Gamemasters are the beating heart of an RPG home game. Their hard work creates the adventures player characters play through and the world their characters experience. If you’re a GM you are constantly honing your skills. Here are d6 basic ways to help you improve as a GM or start for the first time.
As you consider these ideas, think of tabletop RPG home games as a three legged tripod. You have creativity and story telling, rule design and adjudication, and the social interaction with your players that all combine to make up actual RPG game play. If you deeply understand and apply these first three concepts, you will have the basics to understand GMing. The last three concepts are needed to be a competent GM and build on the first three ideas.
As you consider these ideas, think of tabletop RPG home games as a three legged tripod. You have creativity and story telling, rule design and adjudication, and the social interaction with your players that all combine to make up actual RPG game play. If you deeply understand and apply these first three concepts, you will have the basics to understand GMing. The last three concepts are needed to be a competent GM and build on the first three ideas.

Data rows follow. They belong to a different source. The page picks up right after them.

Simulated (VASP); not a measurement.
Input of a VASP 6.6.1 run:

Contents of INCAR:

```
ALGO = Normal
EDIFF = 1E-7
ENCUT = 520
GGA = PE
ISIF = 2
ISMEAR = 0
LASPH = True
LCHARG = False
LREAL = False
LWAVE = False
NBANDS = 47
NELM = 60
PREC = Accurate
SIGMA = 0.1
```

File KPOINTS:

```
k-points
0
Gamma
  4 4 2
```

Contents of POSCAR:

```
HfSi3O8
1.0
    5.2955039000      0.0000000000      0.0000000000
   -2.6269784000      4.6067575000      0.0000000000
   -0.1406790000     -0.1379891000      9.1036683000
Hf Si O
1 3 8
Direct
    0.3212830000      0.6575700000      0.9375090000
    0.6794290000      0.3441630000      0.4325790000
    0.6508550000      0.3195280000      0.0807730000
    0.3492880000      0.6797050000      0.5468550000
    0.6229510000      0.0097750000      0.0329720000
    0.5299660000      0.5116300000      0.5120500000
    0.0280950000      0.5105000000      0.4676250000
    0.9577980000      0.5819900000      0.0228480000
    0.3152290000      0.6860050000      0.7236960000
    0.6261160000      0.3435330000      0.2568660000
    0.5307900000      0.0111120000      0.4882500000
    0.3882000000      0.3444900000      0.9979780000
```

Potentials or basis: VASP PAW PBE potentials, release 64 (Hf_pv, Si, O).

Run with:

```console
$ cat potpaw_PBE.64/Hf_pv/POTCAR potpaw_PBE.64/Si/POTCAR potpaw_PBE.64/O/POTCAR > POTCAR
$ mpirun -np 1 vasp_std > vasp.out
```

- Read Books: A foundation for running RPGs, reading fiction lays the groundwork for world building, NPC creation, and adventure ideas. Read everything not just fantasy, science fiction, or horror. Non-fiction too. A book on architecture may hone your map making skills. A murder mystery may inspire your next adventure when the king is assassinated. You want to steep yourself in the underpinnings of the hobby: Tolkien, Lovecraft, Burroughs, Vance, Heinlein, Howard, Asimov and more. Don’t neglect the newest works either though: Tad Williams, Terry Brooks, Neil Gaiman, Chine Melville, Jim Butcher etc. I also enjoy J. A. Jance’s modern crime thriller series starring Sheriff Joanna Brady. If you are at a loss, choose a Hugo or Nebula award winner or a Pulitzer Prize winning book to read.
- Read RPGs: If fiction builds your appreciation of world and NPC building, then reading RPGs will hone your knowledge of rule design, game play, and GMing. Read more RPGs than you play and you will be exposed to a variety of new ideas, new ways to run games, and even new ways to think about running game. I may never run certain RPGs but my understanding of my favorite RPGs are greatly broadened by reading the rules for other systems.
- Play as a Player: If you want to understand your players, what hosting a game looks like, and the nuances that go into GMing then play a few games as a player. The easiest way to understand a player’s mindset and goals is to be one yourself. Just remember to leave your GMing hat behind and put all your effort into helping the GM and other players create an engaging game session. Remember how you felt as a player and keep those feelings, thoughts, and goals in mind the next time your GM.
- Know your RPG: You read a lot. You play every once in a while as a player. To take your game to the next level, also delve deeply into the actual RPG you are running right now. Take time to reread rules, especially those sections that trip you up. Delve into the lore of the RPG and seek to deeply understand the tone and themes of the game. Immerse yourself in your RPG of choice.
- Know Your PCs and Your Campaign: Take the time to understand the characters your players are running, not just the game stats but who they are, where they have been, and where they are going. Try to memorize the names of each player’s character and use those character names in game. Review your previous adventures in the campaign. Update NPCs who survived previous encounters, update visited locations, move the timeline forward, and figure out what scheming villains have accomplished since last session. Remember what your players enjoyed in previous adventures and build on those experiences while at the same time introducing one or two new concepts and experiences.
- Know Your Adventure: Whether you write your own or use a published adventure, you need to organize your adventure. You need to carefully read a published adventure and turn the information into your own adventure notes. Try to configure encounters to one page including map and rule information like stats and defined terms. Write quick reminders on how certain rules work. If you can’t remember what the blinded condition in D&D 5E does and you need it for fighting a medusa, write needed details in your adventure notes. Keep a random list of NPC names and leave space for information you don’t want to forget after you actually run an adventure or as a place to count down hit points. Monster and NPC stat blocks usually leave out critical information like what class features and feat do, spell descriptions, special weapon and gear abilities, and more. Decide what you need to know to run the creature and record the information in your adventure notes.